This thread has been locked.

If you have a related question, please click the "Ask a related question" button in the top right corner. The newly created question will be automatically linked to this question.

MSP430 C compiler 4.4.1 doesn't optimize indexed store/load after variable optimized to register

Hello all:

With optimization on, the C compiler can decide to allocate a register to what was a variable; after it does that, though, if that variable had been being used as an index on an indexed store/load, it seems like there's an unnecessary register copy that doesn't go away, because when the variable was 'real', it needed to be copied to a register for the indexed load/store.

This occurs with all levels of optimization. 

Practically, what this leads to is that code like this:

uint8_t buf[16];
struct my_pointers {
   uint8_t rd_ptr;
   uint8_t wr_ptr;
} pointers;
struct my_pointers *p = &pointers;

int main(void) {
  uint8_t tmp;
  tmp = p->wr_ptr;
  buf[tmp++] = P1IN;
  tmp = tmp % 16;
  p->wr_ptr = tmp;
}

is less efficient than this:

uint8_t buf[16];
struct my_pointers {
   uint8_t rd_ptr;
   uint8_t wr_ptr;
} pointers;
struct my_pointers *p = &pointers;
uint8_t *const rd_ptr = &(p->rd_ptr);
uint8_t *const wr_ptr = &(p->wr_ptr);

int main(void) {
  uint8_t tmp;
  tmp = *wr_ptr;
  buf[tmp++] = P1IN;
  tmp = tmp % 16;
  *wr_ptr = tmp;
}

(The 'tmp' there doesn't do anything, removing it in this sample code and just working with p->wr_ptr/*wr_ptr doesn't change anything).
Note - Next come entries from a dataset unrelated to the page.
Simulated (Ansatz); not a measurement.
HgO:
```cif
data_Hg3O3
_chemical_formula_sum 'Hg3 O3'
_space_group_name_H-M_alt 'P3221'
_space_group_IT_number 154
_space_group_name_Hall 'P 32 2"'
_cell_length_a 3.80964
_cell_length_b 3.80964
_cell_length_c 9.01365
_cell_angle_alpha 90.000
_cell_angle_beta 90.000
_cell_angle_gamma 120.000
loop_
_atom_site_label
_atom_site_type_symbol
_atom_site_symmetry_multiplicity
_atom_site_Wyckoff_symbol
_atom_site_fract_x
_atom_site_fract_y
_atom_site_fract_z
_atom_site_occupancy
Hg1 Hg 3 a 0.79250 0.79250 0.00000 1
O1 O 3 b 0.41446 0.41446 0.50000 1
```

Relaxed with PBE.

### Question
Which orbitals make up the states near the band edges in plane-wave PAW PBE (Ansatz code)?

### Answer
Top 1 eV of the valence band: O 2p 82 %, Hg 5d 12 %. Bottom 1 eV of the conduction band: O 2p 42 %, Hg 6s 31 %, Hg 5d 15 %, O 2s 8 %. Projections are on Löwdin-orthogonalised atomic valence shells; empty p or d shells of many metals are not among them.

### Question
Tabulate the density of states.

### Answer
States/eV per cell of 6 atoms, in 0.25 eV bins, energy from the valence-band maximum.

In the first case the first read of p->wr_ptr to a temporary variable is optimized to a register, but then the indexed store afterwards still includes a register copy before it:



        MOV.B     &pointers+1,r15       ; [] |23| 
        MOV.B     r15,r14               ; [] |23| 
        MOV.B     &PAIN_L+0,buf+0(r14)  ; [] |23| 

whereas in the second case, there is no read of p->wr_ptr needed, as now it's just a pointer. So it generates:

        MOV.B     &pointers+1,r15       ; [] |37| 
        MOV.B     &PAIN_L+0,buf+0(r15)  ; [] |37| 

In the assembly file, you can see that in the optimized case, there's been an intermediary variable optimized away - it says "r15 assigned to $O$C1".

Obviously with lots of structure pointers like this, this cost can get pretty high if there are lots of indexed loads/stores. 

I'm attaching a "test case" - which includes a 'bad style' indexed store and a good style' indexed load (and the reverse, commented out) so you can see.8877.main.cpp

  • Thank you for notifying us of this problem, and submitting a well defined test case.  I can reproduce your results.  I filed SDSCM00052087 in the SDOWP system to have this investigated.  It is not filed as a defect report, but a performance issue.  The code generated by the compiler is correct, but not optimal.  Feel free to follow it with the SDOWP link below in my signature.

    Thanks and regards,

    -George